Introductory Words to a Eurythmy Performance

Eurythmy1 Eurythmy is said to be an art that uses movement forms of the human organism in and out of space, as well as moving groups of people, as its means of expression. However, it is not about mimic gestures or dance movements, but about a real, visible language or song. When speaking and singing, the human organs shape the air stream in a certain way. If one studies the formation of sound, vowels, consonants, sentence structure, verse formation, and so on, in a spiritually alive way, one can form very definite ideas about the plastic forms that arise during the corresponding speech or song revelations. These can now be recreated by the human organism, especially by the most expressive organs, the arms and hands. This makes it possible to see what is heard when singing or speaking.

Because the arms and hands are the most expressive organs, eurythmy consists primarily of the shaped movements of these organs; then the movement forms of the other organs are added in a supportive way, as with ordinary speech, facial expressions and ordinary gestures. The difference between eurythmy and dance can be seen particularly clearly by looking at the eurythmic accompaniment of a piece of music. In this case, what appears to be dance is only a secondary matter; the main thing is the visible singing that is created by the arms and hands.

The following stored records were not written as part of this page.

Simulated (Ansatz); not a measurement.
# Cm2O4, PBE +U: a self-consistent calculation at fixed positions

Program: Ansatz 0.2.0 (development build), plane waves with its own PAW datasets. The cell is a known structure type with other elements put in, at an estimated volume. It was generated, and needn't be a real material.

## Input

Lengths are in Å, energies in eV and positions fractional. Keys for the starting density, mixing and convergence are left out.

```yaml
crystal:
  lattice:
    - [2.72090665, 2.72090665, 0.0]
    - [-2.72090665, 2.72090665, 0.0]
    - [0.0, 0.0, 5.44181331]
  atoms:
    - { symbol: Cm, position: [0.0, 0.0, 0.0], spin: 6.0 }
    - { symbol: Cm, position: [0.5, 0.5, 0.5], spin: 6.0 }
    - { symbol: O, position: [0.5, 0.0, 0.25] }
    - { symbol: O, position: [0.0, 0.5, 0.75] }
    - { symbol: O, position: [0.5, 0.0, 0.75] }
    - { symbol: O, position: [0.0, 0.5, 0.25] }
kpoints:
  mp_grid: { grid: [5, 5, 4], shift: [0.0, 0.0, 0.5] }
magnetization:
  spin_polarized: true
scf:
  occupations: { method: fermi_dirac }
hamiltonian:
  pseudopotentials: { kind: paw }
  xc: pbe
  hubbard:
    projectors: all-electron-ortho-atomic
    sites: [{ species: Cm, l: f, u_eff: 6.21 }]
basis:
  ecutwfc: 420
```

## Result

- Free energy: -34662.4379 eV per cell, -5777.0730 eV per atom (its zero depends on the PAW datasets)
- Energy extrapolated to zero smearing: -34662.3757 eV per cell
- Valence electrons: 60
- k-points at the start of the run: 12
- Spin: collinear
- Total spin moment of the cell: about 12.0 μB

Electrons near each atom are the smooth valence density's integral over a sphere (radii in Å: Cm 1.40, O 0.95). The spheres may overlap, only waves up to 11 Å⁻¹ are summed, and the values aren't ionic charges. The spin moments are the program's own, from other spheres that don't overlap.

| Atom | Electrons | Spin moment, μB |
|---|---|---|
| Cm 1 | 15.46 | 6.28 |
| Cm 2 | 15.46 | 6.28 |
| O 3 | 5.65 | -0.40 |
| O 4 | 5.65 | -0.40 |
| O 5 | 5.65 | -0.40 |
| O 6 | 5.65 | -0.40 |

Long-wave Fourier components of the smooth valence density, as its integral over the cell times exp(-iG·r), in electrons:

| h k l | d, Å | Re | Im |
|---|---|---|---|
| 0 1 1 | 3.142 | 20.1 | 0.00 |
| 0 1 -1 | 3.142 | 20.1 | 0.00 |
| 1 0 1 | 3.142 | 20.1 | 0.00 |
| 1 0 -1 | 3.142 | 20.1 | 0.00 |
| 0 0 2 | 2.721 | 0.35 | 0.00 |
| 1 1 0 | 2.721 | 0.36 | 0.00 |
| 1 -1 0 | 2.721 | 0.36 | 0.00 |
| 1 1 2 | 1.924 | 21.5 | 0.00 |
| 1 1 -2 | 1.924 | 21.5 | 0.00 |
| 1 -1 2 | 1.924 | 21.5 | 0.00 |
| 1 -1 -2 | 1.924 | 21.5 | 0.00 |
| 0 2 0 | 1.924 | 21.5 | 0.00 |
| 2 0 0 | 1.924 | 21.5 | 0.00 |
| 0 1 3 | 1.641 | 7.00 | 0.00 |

One should not think that a single form of movement in eurythmy is arbitrary. At a particular moment, a certain form of movement must be created as an expression of something musical or poetic, just as a certain tone must be created in singing or a certain sound in speech. In the language of movement of eurythmy, the human being is as bound as in singing or speaking to tone and sound. But he is equally free in the beautiful, artistic design of eurythmic movement forms as he is in language or song.

This enables us to present a piece of music that is being played in eurythmy, in a visible song, or to present a recited or declaimed poem in a visible language at the same time. And since language and music come from the whole human being, their inner content appears all the more vivid when the audible is accompanied by the visible. For everything that is sung and spoken actually moves the whole human being; in ordinary life, the tendency to movement is only held back and localized in the organs of speech and song. Eurythmy only reveals what is always inherent in these human expressions of life as a tendency to move, but which remains hidden in the disposition. - A kind of orchestral interaction of the audible and visible is achieved by adding eurythmy to instrumental music performance and to recitation or declamation.

For recitation and declamation to be presented in connection with eurythmy, it is important to note that these must occur in a truly artistic form of language. Reciters or declaimers who only emphasize the prose content of the poem cannot participate in eurythmy. True artistic poetry arises only through the imaginative or musical shaping of language. The content of prose is not the artistic element; it is only the material through which the pictorial aspect of language, or also the beat, rhythm, verse structure and so on, should reveal itself. All poetic language is already a hidden eurythmy. The reciter or declaimer must bring out of the poem what the poet has put into it through the pictorial, plastic or musical aspect of language. Dr. Steiner has been specially training this art of recitation and declamation for years. Only such a language art can be performed together with eurythmy, because only then can the reciter offer the ear what the eurythmist presents to the eye in the way of sound formation and sound sculpture. It is only through such interaction that what really lives in poetry is brought before the soul of the listener and spectator.

Eurythmy is not intended for an indirect understanding of the intellect, but for direct perception. The eurythmist must learn the visible language form by form, just as a human being must learn to speak. But the effect of eurythmy accompanied by music or speech is one that is felt directly through mere contemplation. Like music, it also has an effect on people who have not learned the forms themselves. For it is a natural, an elementary revelation of the human being, while language always has something conventional about it.

Eurythmy has arisen in the present day in the same way as all the arts arose in their corresponding epochs. These arose from the fact that one brought a soul content to revelation through corresponding artistic means. When a certain artistic means had been mastered to such an extent that it could be used to reveal to the senses what the soul experiences, an art was created. Eurythmy is created by learning to use the most noble of artistic means, the human organism, this microcosm, itself as a tool. In the art of mime and dance, this only happens in relation to parts of the human organism. Eurythmy, however, uses the whole human being as its means of expression. But before such a performance, the audience's forbearance must always be appealed to. Every art had to go through an initial stage. This also applies to eurythmy. It is at the beginning of its development. But because it uses the most perfect instrument imaginable, it must have unlimited possibilities for development. The human organism is this most perfect instrument; it is in reality the microcosm, containing in concentrated form all the secrets and laws of the world. If, through the shaping of movements in eurythmy, we can bring to manifestation what is contained in the essential nature of the organism as a language that physically expresses the whole experience of the soul, then we must be able to express the secrets of the world artistically in a comprehensive way.

What eurythmy can offer at present is only the beginning of what is possible in the direction indicated. But because it makes use of means of expression that can have such a relationship to the nature of the world and of man, it may be hoped that in its further development it will prove itself to be a fully-fledged art in its own right alongside the others.



  1. These “introductory words” were spoken before the eurythmy performances that took place in connection with my lecture series during my English tour to Ilkley, Penmaenmawr and London.